Estate of the artist
Marlborough Gallery, New York
McKee Gallery, New York
Acquired by the present owner from the above in April 1999

Exhibited

New York, The Jewish Museum, Philip Guston: Recent Paintings and Drawings, January - February 1966, n.p., no. 21, illustrated
Santa Barbara, The Santa Barbara Museum of Art, Philip Guston, February - March 1967, n.p., no. 2, illustrated
Detroit, Gertrude Kasle Gallery, Philip Guston: Major Paintings of the Sixties, March - April 1973 (text)
New York, David McKee Gallery, Philip Guston: 1961-65, November 1990, n.p., no. 9, illustrated in color

Catalogue Note

Philip Guston’s 1964 Outdoors bears witness to the artist at a point of transition, oscillating between a sense of subject grounded by solid forms, and an abstract pictorial approach. A leader of the New York School, Philip Guston’s oeuvre followed an elliptical path from figuration to abstraction and back again, and this dual attention to objectivity and abstraction is no better exemplified than in the present work. Painted shortly following Guston’s mid-career retrospective at the Guggenheim in 1962, Outdoors features many of the stylistic hallmarks that had established Guston as a leader of the Abstract Expressionist movement at the time, while also presenting a critical divergence in the artist’s practice. Indeed, refusing to adhere stylistically to the parameters of the movement which he himself had been critical in eliciting and intent on forging new ground, Guston emphatically changed his artistic course of action in the 1960s with works such as the present Outdoors. The darkened hues and weighty forms in the present composition diverge sharply from the pastel flourishes and ethereal fluidity which defined Guston’s work of the previous decade and had garnered the artist such acclaim in the 1950s. Outdoors surges with a deliberate, raw aggression fresh to the artist’s oeuvre. Working in a restrained and somber color palette, Guston overlays fleshy pinks and airy blues with a torrent of hasty gray brushstrokes, against which weighty black forms hover and ebb, curiously revealing and then denying the impression of defined form within an abstract, atmospheric landscape. Speaking to the reduced palette adopted during this period, Guston states: “I did this very deliberately [because] painting became more crucial to me. By crucial I mean that the only measure now was precisely to see whether it was really possible to achieve – to make without any seductive aids like color, for example. Now I’ve become involved in images and the location of those images, usually a single form, or a few forms.” (Philip Guston in “Philip Guston’s Object: Conversation with Harold Rosenberg, 1965,” in Clark Coolidge, Philip Guston: Collected Writings, Lectures, and Conversations, Berkeley, 2011, p. 47). Far from restrictive, within this limited palette “other things open up which are unpredictable, such as atmosphere, light, illusion – elements which do seem relevant to the image but have nothing to do with colors.” (Ibid., p. 32)

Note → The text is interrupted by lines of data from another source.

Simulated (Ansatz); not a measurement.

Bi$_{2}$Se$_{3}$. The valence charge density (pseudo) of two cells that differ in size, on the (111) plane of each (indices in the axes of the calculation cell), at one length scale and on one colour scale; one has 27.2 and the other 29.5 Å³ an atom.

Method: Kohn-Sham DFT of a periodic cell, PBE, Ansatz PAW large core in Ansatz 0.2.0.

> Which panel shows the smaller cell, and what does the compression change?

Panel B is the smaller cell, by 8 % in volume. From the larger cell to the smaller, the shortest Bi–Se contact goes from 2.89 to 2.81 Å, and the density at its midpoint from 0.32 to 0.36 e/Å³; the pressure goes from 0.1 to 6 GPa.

To create the densely layered crosshatched surface and nuanced hues of grey that illuminate these paintings, Guston would begin with black paint and, working over the still-wet paint with new layers of fresh white paint, would end up with gray through this process of addition and erasure. Guston explains: “this form is black, and since you’re working wet on wet all the time – it all has to happen at once, you know – it’s gray. You scrape out and put white over the black.” (The artist cited in Ibid., p. 47) While Guston describes these grays as the product of “erasure” within his practice, this process is equally one of addition as Guston builds up the surface through thick layers of impasto. The paradox that surfaces here – that of both addition and elimination, emergence and disappearance – is vital to this body of work. Guston states: “It’s a question of locating the form you’re making. But this form has to emerge, or grow, out of the working of it, so there’s a paradox. I like form against a background—I mean, simply empty space—but the paradox is that the form must emerge from its background…you are trying to bring your forces, so to speak, to converge all at once into some point.” (Ibid., p. 48) The emotive power of these paintings rests within this paradox.

Capitalizing on the conflict between abstraction and figuration to forge new ground, Outdoors suggests through a frenzied patchwork of agitated brushstrokes the softly illuminated horizon of a darkened landscape while also possessing a weightiness and tangible corporality that foreshadow the artist’s later figurative paintings, the central black orb broadly insinuating the cartoonish cyclops heads that would become Guston’s recurring visual element. Drawing from his Color Field contemporaries, Guston paints with a visual density and prophetic, atmospheric quality that recall the work of Mark Rothko and Barnett Newman. The painterly facture and non-hierarchical structure adopted here also attests to Guston’s study of the Post-Impressionist masters, particularly Paul Cézanne, whose signature taches of paint and experimentations with color and form informed the artist’s investigation into the plasticity of paint and image-making alike. Outdoors is framed by a Cézanne-inspired white border; along the composition’s edge, thick gray brushstrokes resolve and give way to a border of bare, exposed canvas. A testament to Guston’s painterly mastery, the surface of Outdoors reverberates with heightened formal intrigue as enigmatic, shadowy shapes seemingly shift before the viewer’s eyes, intimating at the monolithic structure of object, and yet simultaneously recoiling as form disappears again into the recesses of the canvas.